Fitzpatrick is adamant that crew chiefs pay particular attention to new employees. Just as many military casualties occur with a soldier’s first exposure to combat, Fitzpatrick believes that most accidents happen in the first 90 days on the job. He also cites Mondays as worrisome, when crew members might be unfocused after a weekend away from the job.
“We try to do our tailgate meetings on Monday mornings,” he explains. “We’ve got 62 separate topics in our safety binder for crew chiefs to use, and they use their judgment, depending on what’s most relevant. If there’s been a lot of rain, it could be a tailgate talk on wet weather driving. If trees are on the agenda, it could be about safe pruning, or eye safety, or any other thing that the crew chief thinks is relevant to cover.”

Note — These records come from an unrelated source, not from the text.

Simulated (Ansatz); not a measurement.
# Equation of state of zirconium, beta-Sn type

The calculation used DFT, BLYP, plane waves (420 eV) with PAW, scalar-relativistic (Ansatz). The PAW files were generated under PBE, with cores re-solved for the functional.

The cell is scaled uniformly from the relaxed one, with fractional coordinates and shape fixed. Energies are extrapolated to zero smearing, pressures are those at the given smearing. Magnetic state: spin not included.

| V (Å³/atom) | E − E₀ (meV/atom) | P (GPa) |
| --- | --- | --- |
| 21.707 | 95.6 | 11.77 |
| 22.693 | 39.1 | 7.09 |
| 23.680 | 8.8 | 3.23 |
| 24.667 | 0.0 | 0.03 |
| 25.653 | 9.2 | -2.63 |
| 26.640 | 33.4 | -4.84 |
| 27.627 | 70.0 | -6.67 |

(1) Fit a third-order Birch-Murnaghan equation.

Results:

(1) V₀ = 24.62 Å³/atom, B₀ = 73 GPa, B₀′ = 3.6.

Mike Dingman, senior vice president at ValleyCrest, who oversees the company’s safety program, is also alert to that ‘first 90 days’ window of vulnerability for rookie accidents. “We’ve developed a buddy system on jobsites, as well as created an easy way for new crew members to learn safety habits,” he says. “Workers must wear a green safety vest for the first 90 days. There are a couple of simple reasons we do that. One is that it makes them more visible in the field, and second, it allows more experienced workers to keep an eye on them.”